Yes he does go up and down it a bit within the crossdresser portion and yes he's moved left to right within the crossdresser portion but not into the full transvestite or transsexual part of the spectrum far from it.
Emma (wife)
Hi Davina
I think the danger is that the spectrum can also be considered a continuum (something that changes in character gradually or in very slight stages without any clear dividing points). The Trans spectrum above appears to show gradual increments towards transition. You've gradually moved along this spectrum so the fear has got to be that you continue on this journey.
All I'm saying is that you have a gender expression spectrum and gender identity spectrum. There maybe some overlap but essentially if you are on the gender expression spectrum then you will not transition unless you hop over to the gender identity spectrum. To live as a woman full time you'd be matching your gender expression to your gender identity which would need to be 100% female otherwise you'd have the same conflicts we do as men wanting to dress as women but in reverse.

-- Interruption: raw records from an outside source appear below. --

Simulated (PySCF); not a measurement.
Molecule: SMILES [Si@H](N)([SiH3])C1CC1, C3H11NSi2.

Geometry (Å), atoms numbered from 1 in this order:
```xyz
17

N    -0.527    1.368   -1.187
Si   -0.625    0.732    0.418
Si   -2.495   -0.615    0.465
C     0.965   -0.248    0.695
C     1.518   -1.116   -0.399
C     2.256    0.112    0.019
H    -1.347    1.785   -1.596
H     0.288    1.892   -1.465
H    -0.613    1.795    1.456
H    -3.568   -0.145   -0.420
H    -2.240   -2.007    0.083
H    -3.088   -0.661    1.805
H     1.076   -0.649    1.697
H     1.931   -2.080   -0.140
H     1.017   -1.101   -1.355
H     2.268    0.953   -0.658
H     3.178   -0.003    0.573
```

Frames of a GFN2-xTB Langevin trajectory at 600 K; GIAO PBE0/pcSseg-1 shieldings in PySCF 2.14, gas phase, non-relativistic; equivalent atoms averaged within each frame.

The link you sent through talking about the gender spectrum and definitions does not have 'crossdresser' or 'transvestite' included in the definitions but does have two scales for gender expression and gender identity which mirrors the ways of expressing gender and sexuality on the gender bread person v4 https://www.genderbread.org/resource/genderbread-person-v4-0
The guy who devised the gender bread person used to run with a spectrum but found it didn't;'t really describe hw it actually worked in practice.
If you look on margarine as a crossdresser and a trans woman as butter. Both will wear women's clothes but for completely different reasons. A crossdresser will wear the clothes because of the benefits derived from it. A trans woman will wear the clothes because she identifies as a woman so what else would she wear! That is why I think that they do not sit on the same spectrum.
Trans* is a catch all phrase which cover a lot of different types of people. Dressing as a woman I change my gender from male to female (gender expression) hence transgender. TVChix give a whole multitude of definitions and options. I did not use pre or post op as I do not identify as a woman and have no dysphoria.
The trans spectrum has no way of coping with people born intersex which is why I feel that it one dimensional. It just goes backwards and forwards along a continuum when really you need to build blocks to get to the heart of the matter. it is a little harder to explain but I think it is less fearful when it is understood.
Katie x
In explaining Crossdressing especially to a wife I think it is easy to explain a Trans spectrum and explain where at that given time you are on the spectrum.
For example when I told Esme I was initially just trying clothing on which was where I was, then her asking to make me up introduced me to makeup and I moved up a step to the right wanting to try makeup again… then another step to the right getting a wig and wanting to look as convincing as possible and only dress if I could wear the wig and makeup as well as clothes where I stayed at for a long time … then I chatted to someone on skype and they could see me as Davina (Emma) so up a notch to the point Esme and myself went out in public as “Girls” together years after telling her I was a crossdresser and that’s where I rest on the trans spectrum and don’t intend going further right with the majority of the time moving back left as opportunity to go out dressed may be once per year so you can slide up and down the spectrum over time but nothing to worry about.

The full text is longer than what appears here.